I am a Kenyan woman. Of course, I am scared to walk alone in the dark.
Of course, I am apprehensive about my interactions with men.
Of course, the constant fear of femicide haunts me. Not just for myself, but my young child too.
I mean, how could it not?
Femicide in Kenya: An Unfolding National Emergency
From January to April 2025 alone, 129 women have been murdered, most by people they knew: husbands, boyfriends, acquaintances.
According to a chilling analysis by the Africa Data Hub, of over 930 female murders reviewed, 628 met the United Nations Office on Drugs and Crime (UNODC) definition of femicide: gender-motivated killings of women and girls, often preceded by a pattern of abuse, domestic violence, and coercive control.

These aren’t random crimes,
- 77% of these murders were committed by someone the victim knew, and
- 68% were intimate partners.
A growing number of these cases, 77% as of 2024, also involved sexual assault before the murder. The perpetrators? Primarily men between 18 and 35 years old. The victims? Young women between 18 to 35 years, some even younger. Children.
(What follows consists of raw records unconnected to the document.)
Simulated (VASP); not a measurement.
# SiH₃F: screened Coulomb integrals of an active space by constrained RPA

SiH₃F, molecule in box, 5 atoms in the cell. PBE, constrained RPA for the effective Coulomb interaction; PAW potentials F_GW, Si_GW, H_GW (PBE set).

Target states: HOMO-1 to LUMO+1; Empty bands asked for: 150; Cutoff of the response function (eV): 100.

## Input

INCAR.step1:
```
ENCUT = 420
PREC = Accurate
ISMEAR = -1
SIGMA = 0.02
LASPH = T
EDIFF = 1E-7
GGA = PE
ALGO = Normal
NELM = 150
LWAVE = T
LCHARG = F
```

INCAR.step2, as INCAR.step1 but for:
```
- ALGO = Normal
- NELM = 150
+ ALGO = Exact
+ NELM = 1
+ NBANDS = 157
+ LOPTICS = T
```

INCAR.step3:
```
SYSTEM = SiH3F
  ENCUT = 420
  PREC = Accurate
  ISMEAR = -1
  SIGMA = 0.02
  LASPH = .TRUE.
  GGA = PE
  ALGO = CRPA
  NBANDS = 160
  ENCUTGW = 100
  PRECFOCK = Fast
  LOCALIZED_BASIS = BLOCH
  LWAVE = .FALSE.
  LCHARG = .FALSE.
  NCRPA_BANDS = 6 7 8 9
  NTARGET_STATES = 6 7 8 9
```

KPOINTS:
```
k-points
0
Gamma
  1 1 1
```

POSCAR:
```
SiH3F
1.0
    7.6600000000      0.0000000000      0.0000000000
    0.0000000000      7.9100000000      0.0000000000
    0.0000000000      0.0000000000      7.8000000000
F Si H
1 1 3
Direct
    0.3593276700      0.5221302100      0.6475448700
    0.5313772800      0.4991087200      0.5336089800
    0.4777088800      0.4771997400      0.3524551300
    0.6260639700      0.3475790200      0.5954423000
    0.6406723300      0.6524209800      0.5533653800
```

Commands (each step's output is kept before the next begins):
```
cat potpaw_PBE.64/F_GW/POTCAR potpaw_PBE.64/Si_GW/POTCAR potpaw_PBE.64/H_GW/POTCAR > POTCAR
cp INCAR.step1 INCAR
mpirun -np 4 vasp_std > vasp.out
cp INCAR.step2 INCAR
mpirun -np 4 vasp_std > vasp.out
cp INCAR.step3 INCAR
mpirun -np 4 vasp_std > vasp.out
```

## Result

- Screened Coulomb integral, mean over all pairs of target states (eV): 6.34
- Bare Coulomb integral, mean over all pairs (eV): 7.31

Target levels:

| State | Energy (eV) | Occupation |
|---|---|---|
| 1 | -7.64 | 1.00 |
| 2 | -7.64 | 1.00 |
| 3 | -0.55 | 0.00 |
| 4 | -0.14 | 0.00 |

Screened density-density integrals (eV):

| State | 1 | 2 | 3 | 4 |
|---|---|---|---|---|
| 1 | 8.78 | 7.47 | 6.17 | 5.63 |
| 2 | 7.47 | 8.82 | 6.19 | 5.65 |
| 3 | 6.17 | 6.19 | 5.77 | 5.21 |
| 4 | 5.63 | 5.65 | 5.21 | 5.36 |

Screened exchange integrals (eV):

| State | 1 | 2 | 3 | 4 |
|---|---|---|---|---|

Many of these women died in places that were supposed to be safe, in their homes or with partners in lodgings and Airbnbs. Their bodies brutalized and violated. Over time, there are increasing cases of bodies being found in sacks and dumped along roads, in thickets, or in abandoned buildings.

Femicide in Kenya: The Fight Continues
On January 27th, 2024, Kenyan streets fell into a solemn rhythm of grief, resistance, and collective defiance. Women from all walks of life, allies, civil society organizations, and human rights defenders staged the Total Shutdown Protest.
With banners reading “We will not be silenced!” and “Stop killing us!”, it was a cry from the depths of a nation that has failed its women time and again. Protest chants echoed:“Stop killing women!”“End femicide!”“She was someone!”
And yet, months later, the statistics continue to haunt.

Why Femicide Happens in Kenya
Femicide doesn’t erupt from nowhere. It thrives in a society where violence against women is normalized, where love is equated with possession. Where saying no can be a death sentence.
Common causes include:
- Domestic disputes over finances, jealousy, or refusal of sex.
- Sexual violence, often by known perpetrators.
- Cultural practices like forced marriages or harmful expectations around female submission.
Too many women are blamed for their deaths because of what they wore, who they dated, or where they went.
But again I ask myself, what about that 7-year-old girl who was raped and murdered? Is it because of what she wore?

And Justice?
Verdicts handed out in 2024 took an average of 4.01 years, spanning from the first court appearance to the final verdict. Up from the 3.6-year average between 2016 to 2023. All while the victim’s families suffer, and the perpetrators roam freely.
Kenya has laws in place, but it is the implementation and enforcement that remain a huge challenge to justice. Too many cases stall, get buried in bureaucracy, or are dismissed entirely.
What Can Be Done?
Tackling femicide will require getting to the heart of the problem, figuring out how to stop women from being killed.
This is no longer about young men and unemployment, it’s about a deep-rooted cultural issue, a misogyny that transcends generations.
We need:
- Early education that challenges gender stereotypes.
- Support systems for survivors.
- Laws that do not just exist on paper but are enforced.
- A justice system that does not make women wait four years for closure.
- Public solidarity. Female rage. Collective memory. Relentless action.
Addressing femicide means confronting the norms, attitudes, and beliefs that enable misogyny to persist across all ages.

Project Red Lipstick: Because Silence is Not an Option
In response to this brutal reality, Ogilvy Africa has launched Project Red Lipstick by partnering with Usikimiye to launch a national campaign using a symbol of bold femininity to protest an ugly truth.
Red lipstick, once a sign of beauty, is now a mark of mourning. A defiant symbol painted on lips to say:“I see you. I remember you. I fight for you.”
Project Red Lipstick is not just about awareness. It’s about making femicide a legally distinct crime in Kenya, with real consequences. It’s about pushing for justice, solidarity, and societal change.

Call To Action
Right now, the project is running a national petition demanding that the Kenyan government declare femicide a crime.
Signing takes less than 60 seconds, but your signature could help save lives.
And, finally
Let us no longer be afraid to name the problem.Let us no longer be afraid to say his name, not just hers. Let us no longer wait for another body to be found in a sack before we act.
Because she was someone. Because she deserved to live. Because we deserve better.
She was never heard. Will you listen now?